The English text is an unofficial translation. In case of any discrepancies between the Swedish text and the English translation, the Swedish text shall prevail.
Notification etc.
Those who wish to participate in the annual general meeting must:
- be listed as a shareholder in the presentation of the share register prepared by Euroclear Sweden AB concerning the circumstances as per the record date of 15 April 2024; and
- give notice of intent to participate no later than 17 April 2024. Notification shall be made either in writing to Acconeer AB, att: Jenny Olsson, Västra Varvsgatan 19, SE-211 77 Malmö, or by email, info@acconeer.com.
The notice shall include full name, personal identification number or corporate registration number, address and daytime telephone number and, where appropriate, information about representative, proxy and assistants. The number of assistants may not be more than two (2). The notification should, where appropriate, be accompanied by proxies, registration certificates and other documents of authority.
In order to be entitled to participate in the meeting, a shareholder whose shares are registered in the name of a nominee must, in addition to giving notice of participation in the annual general meeting, register its shares in its own name so that the shareholder is listed in the share register as of the record date of 15 April 2024. Such re-registration may be temporary (so-called voting rights registration), and a request for such voting rights registration shall be made to the nominee, in accordance with the nominee’s routines, at such time in advance as decided by the nominee. Voting rights registration that has been made by the nominee no later than the second banking day after 15 April 2024, will be taken into account in the presentation of the share register.
Proxies etc.
If a shareholder is to vote through a proxy, a written, dated and signed proxy by the shareholder must be provided at the general meeting. The proxy may not be older than one (1) year, unless longer validity (maximum of five (5) years) is stated in the proxy. If the proxy is issued by a legal entity, the current registration certificate or equivalent authorisation document for the legal entity must also be provided. To facilitate an easier passing, a copy of the proxy and other documents of authority should be enclosed with the registration for the general meeting. Proxy forms will be kept available on the Company’s website, www.acconeer.com, and at the Company’s head office and will be sent by post to shareholders who contact the Company and state their address.
Proposed agenda
- Opening of the meeting.
- Election of chairman of the meeting.
- Election of one or two persons to approve the minutes.

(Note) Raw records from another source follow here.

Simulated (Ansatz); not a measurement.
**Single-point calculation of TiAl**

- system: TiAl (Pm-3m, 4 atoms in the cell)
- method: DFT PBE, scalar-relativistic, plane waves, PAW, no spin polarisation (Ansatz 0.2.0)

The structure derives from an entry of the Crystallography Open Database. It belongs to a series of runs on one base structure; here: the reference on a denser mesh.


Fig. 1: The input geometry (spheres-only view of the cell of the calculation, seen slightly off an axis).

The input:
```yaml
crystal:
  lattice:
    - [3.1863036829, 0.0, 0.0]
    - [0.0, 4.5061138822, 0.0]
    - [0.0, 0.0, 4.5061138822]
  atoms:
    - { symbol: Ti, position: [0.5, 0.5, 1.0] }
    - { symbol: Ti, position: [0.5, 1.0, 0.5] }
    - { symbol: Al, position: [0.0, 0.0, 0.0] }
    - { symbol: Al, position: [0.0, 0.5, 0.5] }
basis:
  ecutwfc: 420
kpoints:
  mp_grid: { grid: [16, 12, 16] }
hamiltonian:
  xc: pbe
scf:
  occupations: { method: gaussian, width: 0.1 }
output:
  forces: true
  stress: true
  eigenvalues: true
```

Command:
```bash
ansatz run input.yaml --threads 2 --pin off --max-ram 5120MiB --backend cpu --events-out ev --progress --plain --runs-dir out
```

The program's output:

- Preparation and approval of the voting list.
- Approval of agenda.
- Determination as to whether the meeting has been duly convened.
- Presentation of the annual report and the auditor’s report.
- Address by the CEO.
- Resolution on:
- Adoption of the income statement and balance sheet.
- Disposition of the Company’s profit or loss according to the established balance sheet.
- Discharge from liability of the board of directors and the CEO.
- Determination of fees to the board of directors and the auditors.
- Election of the board of directors and the auditor.
- Resolution on:
- Directed issue of warrants.
- Approval of transfer of warrants.
- Closing of the meeting.
Item 2 – Election of chairman of the meeting
The board of directors has proposed that attorney-at-law Henric Stråth or, if he is prevented from attending, the person appointed by the board of directors shall be elected chairman of the meeting.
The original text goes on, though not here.